JuMP: many small problems or one combined problem?

I am solving many independent assignment/matching problems using JuMP. Since the problems are independent, it is theoretically no different if I solve each of them separately or if I solve one big combined problem. However, I am wondering about the computational efficiency of each approach? Solving many problems incurs lots of model building & setup costs, but solutions to larger problems often start taking relatively more time as the problem size grows beyond some threshold.

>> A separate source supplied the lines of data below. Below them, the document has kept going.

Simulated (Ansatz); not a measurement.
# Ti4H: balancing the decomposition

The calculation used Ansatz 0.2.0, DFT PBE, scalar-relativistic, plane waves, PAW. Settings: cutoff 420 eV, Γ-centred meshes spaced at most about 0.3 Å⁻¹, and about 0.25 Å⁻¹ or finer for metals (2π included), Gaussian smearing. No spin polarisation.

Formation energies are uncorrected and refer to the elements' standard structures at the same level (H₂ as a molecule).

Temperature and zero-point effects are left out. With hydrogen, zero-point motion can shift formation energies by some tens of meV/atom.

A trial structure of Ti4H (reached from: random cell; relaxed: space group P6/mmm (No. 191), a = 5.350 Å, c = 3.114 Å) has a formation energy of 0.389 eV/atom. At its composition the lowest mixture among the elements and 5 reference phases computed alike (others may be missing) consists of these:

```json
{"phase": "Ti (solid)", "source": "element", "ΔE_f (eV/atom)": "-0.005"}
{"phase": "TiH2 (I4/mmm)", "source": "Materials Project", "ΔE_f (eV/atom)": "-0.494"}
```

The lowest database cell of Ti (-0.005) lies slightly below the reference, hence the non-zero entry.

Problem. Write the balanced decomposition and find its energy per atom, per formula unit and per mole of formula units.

Here is an example of one of these small problems:

using JuMP, HiGHS

qtyowned = [400, 400, 100, 100]
val = [10, 10, 10, 10.50]
qtysold = [200, 200, 200, 200, 100, 100]
saleprc = [10, 10, 10, 10, 10, 10.50]

N = size(qtysold,1)
K = size(qtyowned,1)

model = Model(HiGHS.Optimizer)
@variable(model, x[i=1:N, k=1:K], Bin)
@constraint(model, [i=1:N], sum(x[i,:]) == 1)
@constraint(model, [k=1:K], sum(x[j,k] * qtysold[j] for j in 1:N) == qtyowned[k])
@constraint(model, [k=1:K], sum(x[j,k] * qtysold[j] * saleprc[j] for j in 1:N) == qtyowned[k] * val[k])
round.(Int, value.(x))

NB: sometimes I add a quadratic objective for aligning timestamps as well, if that matters at all.

I can stack a bunch of these problems together by either making x really big and adding another eligibility constraint or by looping over this and creating lots of subproblems in one model. Usually the dimension is small but sometimes N and K can be as large as 50 or 100 for a single problem. Would it be faster to keep them separate or combine them?

Also, separately, the first constraint is equivalent to SOS1(), correct? But I haven’t found a solver that supports that constraint. Would that be faster?

You could build one model and then modify its coefficients iteratively? If all your problems have the same size, this would definitely be less memory-hungry, even in the scenario where the solver recognizes the independence of the subproblems. On the other hand, it would prevent parallelism.

1 Like

They are not all the same size. Probably most are approx. the size of the MWE but some can be an order of magnitude larger. Right now I do sort of like a hybrid + batched approach where I combine some of the problems together (say, 500 individual problems becomes 16 larger problems) and then I solve each on a single thread.

I am not sure if I understand your question correctly, but I would expect that solving the problems separately is faster (including time for building the models). Assuming that you have to solve k problems with n binary variables:

  • The worst-case size of the branch-and-bound tree for solving one problem is 2^n

  • If you solve them separately you would have k * 2^n

  • If you combine the problems into one large one, you would have 2^(kn)

1 Like

I mean that the set of {qtyowned,val,qtysold,saleprc} changes, but that the JuMP model always looks like that one.

If I have P such problems (assume they are all the same size N by K), I can combine them in 2 ways. One way, I can make x[i=1:N*P,k=1:K*P] and introduce an additional indicator constraint x <= eligible where eligible is a Boolean array with the same size as x that indicates the grouping structure. If there are lots of groups, this becomes a big problem. I think I found this to be a bad option.

The second way is that I could loop over what is essentially the JuMP @variable and @constraint lines in the MWE (attaching them to the same model), except it requires some clever work in being able to reference the variables.

Anyways, I think that what you said next

is correct. I left the model code quite simple, but put in some effort to be able to efficiently parallelize across the many problems (outside of JuMP) and it seems to be faster than before.

1 Like